[Doc-SIG] which characters to use for docstring markup
Edward D. Loper
edloper@gradient.cis.upenn.edu
Fri, 06 Apr 2001 14:52:21 EDT
I've been a bit busy lately, but I'm still working on coming up with
a good markup language for docstrings...
I was trying to figure out which characters should be used for
markup.. (e.g., to delimit colored regions, etc). And so I wrote
a script to see who often different characters are used in
docstrings, using all the docstrings in the standard library (well,
actually, in /usr/local/lib/python2.0/*.py) as a "representative"
sample. Here are the results:
Character Count Module Count Character
--------------------------------------------------
1 1 ^H
10 3 ^M
11 4 ^
12 5 ~
13 10 {
13 10 }
16 6 %
28 7 $
48 12 ?
50 20 !
70 16 `
75 8 &
87 12 \
108 18 +
130 12 |
197 7 @
222 22 *
229 20 #
269 35 ]
277 36 [
313 44 =
331 53 ;
421 48 /
441 46 "
514 23 <
663 67 :
779 54 _
875 28 >
1302 75 '
1858 94 (
1874 94 )
2145 97 ,
2277 92 -
3413 110 .
1. Any character(s) that are used for markup will have to be either
backslashed/quoted whenever they are used, or will have to be
only allowed in literal blocks. Clearly, we want to keep either
of these to a minimum.
2. These results suggest that using perldoc style coloring, like
B<this>, may not be the best idea, given that '<' and '>' are
used so often. This is because people often talk about orderings
between elements, like x>y. We might be better off using B{this}
instead. '<' and '>' are used 53 times more frequently than
'{' and '}'.
3. It makes much more sense to use "`" rather than "'" for
literals, since "'" occurs 18 times more often. Of course, we
would probably want to use *either* "`" for literals *or*
something like L{literal} or C{code} or whatever.
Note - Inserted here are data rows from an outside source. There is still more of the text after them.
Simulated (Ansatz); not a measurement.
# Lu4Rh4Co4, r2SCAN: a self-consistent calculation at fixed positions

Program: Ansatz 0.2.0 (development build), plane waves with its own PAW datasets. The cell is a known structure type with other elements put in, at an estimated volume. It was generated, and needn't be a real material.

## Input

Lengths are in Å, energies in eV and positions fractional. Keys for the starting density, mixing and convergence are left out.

4. You should keep in mind that any of these characters will be used
in the docstring for *something* (well, actually, I was surprised
to see a backspace in a docstring..). So, for the most part, it's
a matter of inconveniencing the least number of people the least
amount of time..
I'm leaning towards using either::
C{code}, E{emph} etc.
or::
`literal` and *one* *word* *emph* (and that's it)
to color code in my markup. Any comments?
-Edward
p.s., I'll probably have a preliminary description of my proposed
markup language in about 2 weeks.. I hope. :)